She spoke so suddenly, as if this was the day she had always planned to speak, but forgot to inform us about it. I have told her since early on that she was to warn us about these momentous first days - first smile, giggle, crawl, step, word - so that we could both be present and cheer her on. I told her to signal us in whatever way she could muster, maybe a slight wink that says, "hey parents, I have something planned for tomorrow morning that is going to be special."
I think she would live outside if she could. I'm not sure if this is because her first year was spent confined to a 640 square foot loft, high above the surface of the streets, or because I have continuously whispered hypnotically into her ear, "you love the outdoors. you love the outdoors. you love the outdoors." Either way, she seems to enjoy the earth as much as she can at one year of age. She plays in the dirt like it's her job - throwing it around in fits of blissful rage, eating small amounts when we're not looking and always seems to be in a race to get as dirty as possible. She crawls through the grass like a snake and has become close with several pine cones that dot our yard. The only time she has ever fallen asleep on me other than a few times in the first month was on her first hike while strapped to my back. I'd like to think she enjoyed the peace and serenity and views so much that she decided it was a good place to take a nap.

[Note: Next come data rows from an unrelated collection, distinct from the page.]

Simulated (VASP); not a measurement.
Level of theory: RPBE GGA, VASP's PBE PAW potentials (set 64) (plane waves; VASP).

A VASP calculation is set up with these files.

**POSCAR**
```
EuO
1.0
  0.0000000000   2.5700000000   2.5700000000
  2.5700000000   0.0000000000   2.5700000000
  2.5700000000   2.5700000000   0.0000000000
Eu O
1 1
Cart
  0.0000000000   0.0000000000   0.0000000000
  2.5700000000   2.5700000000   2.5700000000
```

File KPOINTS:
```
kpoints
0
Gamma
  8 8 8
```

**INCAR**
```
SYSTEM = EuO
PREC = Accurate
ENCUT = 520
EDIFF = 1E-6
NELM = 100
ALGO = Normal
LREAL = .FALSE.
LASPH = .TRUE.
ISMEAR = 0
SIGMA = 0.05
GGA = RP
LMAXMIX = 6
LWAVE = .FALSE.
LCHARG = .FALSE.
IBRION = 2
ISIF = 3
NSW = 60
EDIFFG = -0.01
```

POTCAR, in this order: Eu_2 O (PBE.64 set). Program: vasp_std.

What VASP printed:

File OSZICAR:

In the morning, just after finishing her bottle of whole milk, she immediately points to the door of her bedroom, signaling her readiness to face the light of the living room. At this point, she used to be satisfied just sitting on the couch with me, cuddling while we watched a few minutes of Sesame Street. But lately, after pointing to the door and walking into the living room, she points to the entrance door. While pointing, she makes a concentrated sound, like "huh," her noise sounding like a question.
And then one recent morning, she came out with her first real, that-was-definitely-a-word word. We both happened to be present, even though there was no wink or other gesture given to us. Her first word came as no surprise. She confidently pointed at the front door, and her in usual way of making each noise sound like a question, she said, "go?"